A study by University of Washington and U.S. Forest Service scientists shows why: The drying power of nighttime air over much of the Western U.S. has increased dramatically in the past 40 years. The paper was published online in July in Geophysical Research Letters, a journal of the American Geophysical Union.
“Nighttime is an important time in fire management. When fires die down at night it gives firefighters a chance to rest, move equipment and strategize. The problem firefighters are reporting is an unexpected increase in nighttime fire activity,” said lead author Andy Chiodi, a UW research scientist at the Cooperative Institute for Climate, Ocean & Ecosystem Studies, a joint center with the National Oceanic and Atmospheric Administration. “Our findings support that this has been going on over the last 40 years over much, but not all, of the Western U.S.”
Earth’s atmosphere is warming due to climate change, and warming in many places has been greater at night. Warmer night air had been suspected as the culprit altering the daily pattern of wildfire activity, with burns continuing later into the night.
The new study, however, shows it’s not just that the night air is warmer, but also a dramatic shift from 1980 to 2019 in its drying power — how much moisture the nighttime air can carry away from the fuels — over much of the Western U.S. This shift is not captured in climate models, and the authors say it could be related to natural long-term cycles rather than to climate change.

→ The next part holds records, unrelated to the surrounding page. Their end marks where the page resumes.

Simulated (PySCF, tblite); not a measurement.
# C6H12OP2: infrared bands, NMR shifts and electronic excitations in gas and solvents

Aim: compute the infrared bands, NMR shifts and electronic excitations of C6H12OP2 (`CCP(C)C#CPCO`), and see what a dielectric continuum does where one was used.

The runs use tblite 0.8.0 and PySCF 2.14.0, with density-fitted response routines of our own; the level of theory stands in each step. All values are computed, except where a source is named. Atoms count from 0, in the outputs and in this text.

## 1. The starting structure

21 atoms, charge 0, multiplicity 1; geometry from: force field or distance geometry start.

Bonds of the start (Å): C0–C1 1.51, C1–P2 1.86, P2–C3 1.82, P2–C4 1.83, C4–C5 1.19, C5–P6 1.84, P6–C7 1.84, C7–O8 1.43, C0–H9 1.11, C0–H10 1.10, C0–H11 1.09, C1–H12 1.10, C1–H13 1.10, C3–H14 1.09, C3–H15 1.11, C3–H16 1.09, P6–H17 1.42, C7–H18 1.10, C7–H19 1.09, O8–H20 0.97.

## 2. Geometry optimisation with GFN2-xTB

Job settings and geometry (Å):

“We paid special attention to the change in recent years compared to the conditions seen in the ’80s and ’90s, which is when many of the current firefighters started their careers, and presumably formed their ideas about what normal fire behavior should look like,” Chiodi said. “We tried to quantify the changes that we were hearing about from firefighters.”
The study looks at the “vapor pressure deficit,” or the difference between the moisture in the air and the saturation moisture level at that air temperature. This difference is a measure of the air’s drying power.
“In the southern Sierra Nevada, the average summer nighttime vapor pressure deficit for the recent decade was 50% higher than the average in the ’80s and ’90s,” Chiodi said. “I was surprised — it’s unusual to see geophysical data change that dramatically.”
Some of this shift in vapor pressure deficit is happening because warmer nighttime air, caused by climate change, produce higher saturation values. But part of the drying power is happening because the nighttime air in some regions has less moisture, and that effect is not predicted by climate change models, at least this much or in this pattern. The authors find a possible connection to the Pacific Decadal Oscillation, a long-term cycle that can influence inland weather.
The increased drying power of nighttime air is especially pronounced in California’s San Fernando Valley and in the Bitterroot-Blue Mountain Region — including parts of the Idaho Panhandle, southeast Washington, northeast Oregon and western Montana.
“Firefighters had been saying for several years that they feel some fires burn later into the evening than they used to,” said co-author Brian Potter at the U.S. Forest Service’s Pacific Wildland Fire Sciences Laboratory. “We found that in some areas, the amount of water in the air is decreasing, sort of doubling up on the warmer nights. These areas, including where the Snake River Complex and Lick Creek fires are burning right now, are much more likely to have fires burn late into the night.”
The analysis used hourly weather outputs from the European Centre for Medium-Range Weather Forecasts. The recently released hourly reconstructions of historical weather allowed investigation of daily cycles.
The next step, Chiodi said, is to further explore the causes of these changes in nighttime vapor pressure deficit. After that, he hopes to connect the atmospheric conditions more directly to fuel moisture and fire behavior.
The other co-author is Narasimhan ‘Sim’ Larkin at the U.S. Forest Service’s Pacific Wildland Fire Sciences Laboratory in Seattle. The research was funded by the U.S. Forest Service through its AirFire research team and by NOAA.